C Buchs wrote:Does the fact that the stay isn't fixed at the bottom and the weights move have anything to do with the reading being off?
That's an interesting question, which I've been thinking about all night.
The stays are big extension springs. The harder you pull (tension), the more they elongate elastically (stretch), and as long as they're loaded in the elastic range, they go back to their original length when the load is removed.
So if you anchor both ends and preload it, then put the Loos gauge on and pull the spring back and hook it, the rope is forced over the two radiused blocks at the bottom into an S-bend, with just a little bend at the spring end, to get back to the straight line above and below.
The bends in the rope will actually increase the tension in the rope, but being elastic, the amount of increase would depend on how long the rope is. If it's very short, then shortening it by .001" will have a greater effect on the tension at either end than if the rope is very long. The longer the rope, the lower its stiffness, just like coil springs or any other tension spring (all other variables held constant, of course).

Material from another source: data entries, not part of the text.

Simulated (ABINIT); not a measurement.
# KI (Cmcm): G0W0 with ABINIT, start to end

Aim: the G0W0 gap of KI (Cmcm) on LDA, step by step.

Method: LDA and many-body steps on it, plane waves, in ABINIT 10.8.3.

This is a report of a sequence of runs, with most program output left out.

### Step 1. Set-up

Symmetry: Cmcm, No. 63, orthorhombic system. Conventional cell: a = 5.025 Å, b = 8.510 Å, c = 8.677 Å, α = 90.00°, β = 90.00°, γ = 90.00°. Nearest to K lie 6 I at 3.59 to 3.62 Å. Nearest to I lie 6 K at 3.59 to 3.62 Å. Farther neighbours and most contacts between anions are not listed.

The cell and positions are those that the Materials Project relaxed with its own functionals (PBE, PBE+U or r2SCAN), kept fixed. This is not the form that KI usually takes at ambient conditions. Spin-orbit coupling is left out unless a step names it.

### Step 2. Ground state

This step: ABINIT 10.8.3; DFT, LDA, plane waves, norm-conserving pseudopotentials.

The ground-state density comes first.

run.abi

A weight hanging off the end of the rope and not in contact with anything else would be the same as an infinitely long rope, since no matter how much you shorten it by bending the rope over the pegs, the tension does not change.
If the gauge was calibrated to take into account the increase in tension when you measure the tension (from the induced bend and therefore increased stretch), then it would be reading lower than the actual tension. And that would require knowing how long the stay is, since that spring rate differs with length. So the built-in error correction would have to be in the other direction, reading lower than actual, and would be dependent on stay length, which would be impossible to know in advance. Uppers are about twice as long as lowers, for instance.
To Sumner's question, the short stay length may be a factor in that the mechanical bending of the rope over the pins causes the strands (which are just individual wires in a 1x19 construction rope) to slide over each other, and not giving enough length at either end may effect that. I had the bottom pins more than 200 rope diameters away from the termination, so I don't think that was causing it, but I'll recheck it later today, as I'm going to run a series adding/subtracting one plate at a time, to plot a curve. Nerdy, I know, but it's actually the world I live in (for work), and I just gotta know.
I'll also try the 1/8" rope. Different scales, which obviously take into account the mechanical resistance to bending (independent of tension) the different sizes offer. And in actual fact, the 1x19 class is stiffer in bending than say 7x19 class rope, which is why Loos states that repeatability will be there for any construction rope, but direct tension measurement is only valid for 1x19 rope.